/rust-async-bench

The cost of Rust async/await

Primary LanguageRust

Rust Async Benchmark

This project attempts to compare the performance of a manually written poll loop vs async/await. It uses "fake" I/O objects that work in memory. The async executor uses no allocs, mutexes, or thread local storage, and tries to be efficient about when to make I/O calls.

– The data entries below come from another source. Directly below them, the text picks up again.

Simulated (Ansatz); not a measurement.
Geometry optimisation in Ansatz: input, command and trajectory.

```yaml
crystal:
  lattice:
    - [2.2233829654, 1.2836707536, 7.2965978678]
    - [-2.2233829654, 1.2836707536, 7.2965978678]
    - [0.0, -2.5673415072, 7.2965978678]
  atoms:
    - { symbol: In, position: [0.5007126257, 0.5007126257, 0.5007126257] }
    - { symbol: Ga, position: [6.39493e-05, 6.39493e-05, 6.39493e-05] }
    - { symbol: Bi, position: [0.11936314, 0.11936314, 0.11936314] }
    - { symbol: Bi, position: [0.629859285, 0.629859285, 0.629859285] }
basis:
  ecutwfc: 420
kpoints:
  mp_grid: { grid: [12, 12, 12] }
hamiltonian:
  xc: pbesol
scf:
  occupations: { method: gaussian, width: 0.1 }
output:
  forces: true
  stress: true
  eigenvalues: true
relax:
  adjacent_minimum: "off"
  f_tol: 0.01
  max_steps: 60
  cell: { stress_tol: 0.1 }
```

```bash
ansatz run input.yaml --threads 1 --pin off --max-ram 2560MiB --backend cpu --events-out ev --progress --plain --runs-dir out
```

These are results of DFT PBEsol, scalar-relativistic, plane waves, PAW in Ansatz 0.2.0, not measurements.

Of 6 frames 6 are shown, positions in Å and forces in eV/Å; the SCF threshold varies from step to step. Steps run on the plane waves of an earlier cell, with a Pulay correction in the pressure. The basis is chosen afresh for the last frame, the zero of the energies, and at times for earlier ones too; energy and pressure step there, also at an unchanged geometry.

Run and print I/O call usage

$ cargo run
    Finished dev [unoptimized + debuginfo] target(s) in 0.02s
     Running `target/debug/rust-async-bench`
sync:  register=33 unregister=33 poll=34 accept=64 read=64 write=64
async: register=33 unregister=33 poll=34 accept=64 read=64 write=64

Run benchmark

cargo bench

Each benchmark measures 32 request/response transactions. Some results running on Linux:

run_sync                time:   [4.7783us 4.7919us 4.8089us]
run_async               time:   [16.847us 16.928us 17.025us]
run_sync_with_syscalls  time:   [138.07us 141.20us 147.21us]
run_async_with_syscalls time:   [152.09us 153.50us 155.30us]

Analysis

Is async Rust "zero cost"?

The non-async benchmarks win, and the async engine in this project is borderline contrived and probably cannot be meaningfully optimized further. Thus, it is safe to say there is a cost to async Rust. However, it is important to put this in perspective:

  • The cost is only some in-app state and function calls. Async Rust does not require heap allocations, threading primitives, or other conventionally costly operations. The number of system calls can be kept the same as a poll loop.

  • The cost of doing anything meaningful in an application will likely dwarf the cost of async execution. For example, merely adding bogus system calls closes the gap between the benchmarks considerably, with the non-async implementation being only 9% faster.

  • The benchmarks test 32 requests. The difference between the async and non-async syscall benchmarks is 12.3us. Divided by 32, that's an overhead of around 385ns per request. In a server app, that's practically free. For comparison, Box::new(mem::MaybeUninit::<[u8; 16384]>::uninit()) on the same machine takes 465ns.

How it works

In order to simulate a somewhat realistic application style, the benchmark is implemented as a fake network server that responds to requests. It accepts "connections", which are bidirectional streams of bytes. For each connection, it reads a line of text as a request, then it writes a line of text as a response.

The I/O primitives are FakeListener, FakeStream, and Poll, analogous to TcpListener, TcpStream, and Mio's Poll. There is no client side, and thus no client-side overhead when benchmarking.

There are two kinds of tasks to perform: accept connections and process connections. The non-async version is implemented as a poll loop with all tasks intermingled. The async version is implemented as individual future instances for each task, that are then executed concurrently.

Both versions of the application can be run with or without syscalls. When syscalls are enabled, libc::read is called on an empty pipe every time there would have been an I/O operation.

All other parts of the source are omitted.